The knock on Wooden Shjips is that if you’ve heard one of their songs, you’ve heard them all. And that might be the knee-jerk reaction to their latest release West, but dig through the layers of distortion, feedback, fuzz and reverb and there’s more than meets the ear.
Scoff if you must, but the band has opened its scope, geographically speaking at least, since the days when it once (assumedly) demanded “Dance, California” on a 7-inch single, but also sonically. The new record takes in a more vast landscape. The subject matter, the mythology of the American West, certainly suits the band’s vast and driving sound, which has always been one very-fast-car-with-no-top away from the classic road trip.

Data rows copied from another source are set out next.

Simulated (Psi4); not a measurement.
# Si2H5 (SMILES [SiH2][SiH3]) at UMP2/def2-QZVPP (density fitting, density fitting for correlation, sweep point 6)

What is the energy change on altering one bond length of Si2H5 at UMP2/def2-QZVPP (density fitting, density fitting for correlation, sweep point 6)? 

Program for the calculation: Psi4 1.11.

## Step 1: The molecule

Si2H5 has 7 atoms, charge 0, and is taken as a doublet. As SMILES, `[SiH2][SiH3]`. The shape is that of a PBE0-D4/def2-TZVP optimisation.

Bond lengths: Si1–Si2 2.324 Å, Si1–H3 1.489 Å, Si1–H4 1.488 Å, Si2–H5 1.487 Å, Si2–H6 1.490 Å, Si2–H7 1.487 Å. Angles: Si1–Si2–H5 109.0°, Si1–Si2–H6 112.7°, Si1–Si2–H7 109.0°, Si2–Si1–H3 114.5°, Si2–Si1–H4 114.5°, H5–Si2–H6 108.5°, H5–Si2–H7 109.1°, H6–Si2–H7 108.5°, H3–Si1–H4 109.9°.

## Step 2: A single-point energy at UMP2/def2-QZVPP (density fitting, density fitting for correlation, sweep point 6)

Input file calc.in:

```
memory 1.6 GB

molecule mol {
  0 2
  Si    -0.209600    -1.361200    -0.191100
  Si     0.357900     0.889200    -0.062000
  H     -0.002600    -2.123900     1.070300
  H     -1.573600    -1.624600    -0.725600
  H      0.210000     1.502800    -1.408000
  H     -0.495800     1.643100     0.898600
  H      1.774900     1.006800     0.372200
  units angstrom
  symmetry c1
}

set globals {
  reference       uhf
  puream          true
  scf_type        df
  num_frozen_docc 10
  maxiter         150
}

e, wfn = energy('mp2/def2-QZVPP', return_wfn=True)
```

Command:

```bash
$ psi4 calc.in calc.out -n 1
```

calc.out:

And like any good road trip, Wooden Shjips songs are much more about the journey than the destination. Which is to say, they meander but they do so quite deliberately, and they make no U-turns in the form of verses or choruses — they move straight ahead until they get to the end.
Like a large red convertible doing 120 on the interstate streaking by canyons, mountains, plains and blue sky, the band is razor sharp in its focus, Wooden Shjips’ huge swirling walls of guitar drive the music into a propulsive drone. Kaleidoscopic keyboards parts and buzzsaw guitars that sound like they could have escaped from Wooden Shjips two self-produced albums for Holy Smoke and a slew of 7-inches creep through West as if they were leitmotifs. Though here things get a bit more textured, which, where Wooden Shjips is concerned, is sort of like Robert Rauschenberg adding more layers to a painting. A downright rockabilly twang is buried somewhere deep in the song “Looking Out”; a jukebox riff that sounds like Crazy Horse played through a Rushmore-size stack of amps thunders through “Home”; “Flight” borrows a harmonic progression from Cream (and shakes the dust off it) and then twists it through a death trip full of Ghost highway rattles, tambourines and Wurlitzer.
This album marks the first time the band has recorded in a proper studio and with an outside engineer, and it shows. Fans of the gnarled edges and crackle that pervaded Wooden Shjips’ early output (since 2006 to now) will find none of that here. Where some of those early songs sounded like something a young Jack Nicholson might have heard in his head had he dropped acid in the desert and stumbled upon a Jefferson Airplane concert, the new record smoothes those edges with waves of more managed distortion that wash over the songs.
Ripley Johnson’s vocals though, if anything, are buried deeper in the mix and harder to make out. With the richer production he tends to sound a bit less like he’s channeling Suicide’s Alan Vega, though the influence is still undeniable. However, good luck trying to make out many of the lyrics. But how much more than “Driving till we get [inaudible]/ leaving all the [inaudible] behind/ nothing on our empty minds” in “Crossing” do you really need? As the songs are almost trance inducing impressionist meditations and not narratives per say (well, that’s a best guess), hearing every word (even with headphones) may not be of the essence. If you needed any further proof of this, on the album’s closer, “Rising,” the vocals are played backwards for the entire five-plus minutes of the track.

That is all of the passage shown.